[gpfsug-discuss] bizarre performance behavior

Kumaran Rajaram kums at us.ibm.com
Thu May 4 23:22:12 BST 2017


Hi,

>>So the problem was some bad ib routing. We changed some ib links, and 
then we got also 12GB/s read with nsdperf.
>>On our clients we then are able to achieve the 7,2GB/s in total we also 
saw using the nsd servers!

This is good to hear.

>> We are now running some tests with different blocksizes and parameters, 
because our backend storage is able to do more than the 7.2GB/s we get 
with GPFS (more like 14GB/s in total). I guess prefetchthreads and 
nsdworkerthreads are the ones to look at?

If you are on 4.2.0.3 or higher, you can use workerThreads config paramter 
(start with value of 128, and increase in increments of 128 until MAX 
supported) and this setting will auto adjust values for other parameters 
such as  prefetchThreads, worker3Threads etc.

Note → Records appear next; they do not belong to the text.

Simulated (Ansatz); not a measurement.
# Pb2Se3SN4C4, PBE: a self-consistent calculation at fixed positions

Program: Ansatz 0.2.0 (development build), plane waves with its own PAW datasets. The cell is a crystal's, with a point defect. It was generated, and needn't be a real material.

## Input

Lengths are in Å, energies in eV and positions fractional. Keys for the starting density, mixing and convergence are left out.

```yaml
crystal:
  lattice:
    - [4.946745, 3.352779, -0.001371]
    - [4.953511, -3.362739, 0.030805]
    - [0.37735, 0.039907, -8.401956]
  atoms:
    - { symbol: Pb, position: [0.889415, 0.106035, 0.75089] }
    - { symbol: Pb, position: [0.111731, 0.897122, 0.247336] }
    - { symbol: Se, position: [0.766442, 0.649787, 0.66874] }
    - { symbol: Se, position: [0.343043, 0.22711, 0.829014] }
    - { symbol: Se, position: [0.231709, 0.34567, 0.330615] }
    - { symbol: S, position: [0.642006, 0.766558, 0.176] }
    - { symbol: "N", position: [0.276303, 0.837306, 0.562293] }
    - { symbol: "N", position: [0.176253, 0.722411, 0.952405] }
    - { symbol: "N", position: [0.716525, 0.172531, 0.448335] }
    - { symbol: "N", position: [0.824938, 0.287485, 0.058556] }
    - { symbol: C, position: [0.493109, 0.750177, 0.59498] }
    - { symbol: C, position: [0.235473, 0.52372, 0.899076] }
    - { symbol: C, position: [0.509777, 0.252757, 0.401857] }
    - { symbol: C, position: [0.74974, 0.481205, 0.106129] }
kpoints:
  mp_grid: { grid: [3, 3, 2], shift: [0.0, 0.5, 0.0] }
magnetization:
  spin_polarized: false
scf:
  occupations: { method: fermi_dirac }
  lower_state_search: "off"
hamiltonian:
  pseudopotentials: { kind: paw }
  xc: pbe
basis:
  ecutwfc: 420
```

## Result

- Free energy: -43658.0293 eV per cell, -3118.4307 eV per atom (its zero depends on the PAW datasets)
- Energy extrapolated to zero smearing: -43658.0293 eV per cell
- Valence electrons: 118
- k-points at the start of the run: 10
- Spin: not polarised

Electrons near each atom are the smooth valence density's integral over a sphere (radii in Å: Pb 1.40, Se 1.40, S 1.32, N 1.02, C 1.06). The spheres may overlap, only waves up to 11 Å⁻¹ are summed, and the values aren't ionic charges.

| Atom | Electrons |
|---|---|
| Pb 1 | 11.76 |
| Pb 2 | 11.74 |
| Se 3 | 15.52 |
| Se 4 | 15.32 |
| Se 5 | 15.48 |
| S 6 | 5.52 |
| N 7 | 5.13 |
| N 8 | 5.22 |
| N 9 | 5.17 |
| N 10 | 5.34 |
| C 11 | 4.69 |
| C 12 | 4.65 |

https://www.ibm.com/developerworks/community/wikis/home?lang=en#!/wiki/General%20Parallel%20File%20System%20%28GPFS%29/page/Tuning%20Parameters

In addition to trying larger file-system block-size (e.g. 4MiB or higher 
such that is aligns with storage volume RAID-stripe-width)  and config 
parameters (e.g , workerThreads,  ignorePrefetchLUNCount), it will be good 
to assess the "backend storage" performance for random I/O access pattern 
(with block I/O sizes in units of FS block-size) as this is more likely 
I/O scenario that the backend storage will experience when you have many 
GPFS nodes performing I/O simultaneously to the file-system (in production 
environment). 

mmcrfs has option "[-j {cluster | scatter}]". "-j scatter" would be 
recommended for consistent file-system performance over the lifetime of 
the file-system but then "-j scatter"  will result in random I/O to 
backend storage (even though application is performing sequential I/O). 
For your test purposes, you may assess the GPFS file-system performance by 
mmcrfs with "-j cluster" and you may see good sequential results (compared 
to -j scatter) for lower client counts but as you scale the client counts 
the combined workload can result in "-j scatter" to backend storage 
(limiting the FS performance to random I/O performance of the backend 
storage).

[snip from mmcrfs]
layoutMap={scatter | cluster}
                  Specifies the block allocation map type. When
                  allocating blocks for a given file, GPFS first
                  uses a round‐robin algorithm to spread the data
                  across all disks in the storage pool. After a
                  disk is selected, the location of the data
                  block on the disk is determined by the block
                  allocation map type. If cluster is
                  specified, GPFS attempts to allocate blocks in
                  clusters. Blocks that belong to a particular
                  file are kept adjacent to each other within
                  each cluster. If scatter is specified,
                  the location of the block is chosen randomly.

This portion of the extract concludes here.